A little while ago I bumped into this article on Scientific American: How to Unleash Your Creativity. It’s a discussion between creativity researchers about just that, creativity. Towards the end, they seem to fall into the trap of directly associating the idea of creativity with the idea of artistry. One reader’s comment at the end of the article pointed out this flaw. While art may be a great example of creativity, science (and many other professions) can also be very creative fields. Since then, I’ve been thinking about the idea of creativity in physics and, from my experience as an aspiring physicist, I can tell you that there are an overwhelming number of outlets for one’s creativity in physics. I feel as though many aspects of scientific creativity are overlooked by a large portion of the population. I began to wonder why that is.

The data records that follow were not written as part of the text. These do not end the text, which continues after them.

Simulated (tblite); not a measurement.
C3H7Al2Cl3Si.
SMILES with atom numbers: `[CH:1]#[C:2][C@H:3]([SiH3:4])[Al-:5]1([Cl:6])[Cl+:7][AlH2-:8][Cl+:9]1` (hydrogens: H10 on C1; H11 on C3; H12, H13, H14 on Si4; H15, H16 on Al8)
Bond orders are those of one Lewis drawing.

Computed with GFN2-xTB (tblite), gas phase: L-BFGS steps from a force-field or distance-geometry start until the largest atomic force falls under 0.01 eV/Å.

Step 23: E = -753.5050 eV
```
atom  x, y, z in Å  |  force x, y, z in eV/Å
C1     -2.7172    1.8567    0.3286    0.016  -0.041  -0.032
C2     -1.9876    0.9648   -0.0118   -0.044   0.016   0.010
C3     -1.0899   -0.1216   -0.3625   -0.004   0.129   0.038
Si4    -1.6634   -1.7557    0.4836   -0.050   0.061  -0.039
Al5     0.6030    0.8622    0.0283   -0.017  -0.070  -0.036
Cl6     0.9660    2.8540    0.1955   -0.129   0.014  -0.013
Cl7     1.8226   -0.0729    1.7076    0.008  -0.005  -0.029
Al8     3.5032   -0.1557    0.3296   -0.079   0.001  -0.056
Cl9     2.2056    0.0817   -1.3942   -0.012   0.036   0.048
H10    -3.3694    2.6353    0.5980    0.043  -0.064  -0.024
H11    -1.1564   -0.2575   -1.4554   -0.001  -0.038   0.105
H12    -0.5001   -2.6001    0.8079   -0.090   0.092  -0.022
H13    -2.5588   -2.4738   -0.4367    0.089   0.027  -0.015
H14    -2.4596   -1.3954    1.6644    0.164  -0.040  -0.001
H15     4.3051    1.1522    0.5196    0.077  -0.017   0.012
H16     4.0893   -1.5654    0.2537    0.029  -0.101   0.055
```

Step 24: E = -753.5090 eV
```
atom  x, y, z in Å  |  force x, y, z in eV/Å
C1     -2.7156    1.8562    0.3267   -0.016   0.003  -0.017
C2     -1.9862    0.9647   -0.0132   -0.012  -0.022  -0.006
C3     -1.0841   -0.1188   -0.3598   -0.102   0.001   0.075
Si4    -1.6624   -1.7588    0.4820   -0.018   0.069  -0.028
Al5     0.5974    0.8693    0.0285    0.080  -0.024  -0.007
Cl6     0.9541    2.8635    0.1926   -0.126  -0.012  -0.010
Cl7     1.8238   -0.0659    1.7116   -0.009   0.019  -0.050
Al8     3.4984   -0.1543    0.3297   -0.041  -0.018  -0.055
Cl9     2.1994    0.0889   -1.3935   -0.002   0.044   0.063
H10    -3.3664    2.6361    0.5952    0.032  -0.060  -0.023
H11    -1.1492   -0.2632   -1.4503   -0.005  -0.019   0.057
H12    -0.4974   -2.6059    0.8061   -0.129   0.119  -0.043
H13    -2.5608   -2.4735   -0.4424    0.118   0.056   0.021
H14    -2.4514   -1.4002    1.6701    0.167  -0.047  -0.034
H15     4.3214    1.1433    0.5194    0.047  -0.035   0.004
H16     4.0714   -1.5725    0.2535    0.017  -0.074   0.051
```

Art seems to be an obvious outlet for creativity. I think this is because it is, for the most part, manifestly accessible to anybody. Art communicates ideas and emotions using media that the vast majority of the population can interpret. If you can read, you can read a poem. If you can see, you can gaze at a painting. If you can hear (or apparently even when you can’t!) you can enjoy music. Artists use the tools (pen and paper, paint and canvas, instruments) to manipulate the media (words, colors and shapes, sound) which are specific to their discipline in order to cause our minds to react in a way that they normally would not. It is not the paint on the canvas that is beautiful, beauty comes from the idea that each of our minds creates upon looking at it. The development of new ways of using the medium (and hence new ways for our minds to react) is creativity. Physics, on the other hand, mainly uses mathematics to manipulate thought patterns. The mathematical expressions and symbols we create and use become, in a sense, metaphors for phenomena we observe in nature. The drawback is that mathematics, at the level needed to understand most physics, is largely inaccessible to the public.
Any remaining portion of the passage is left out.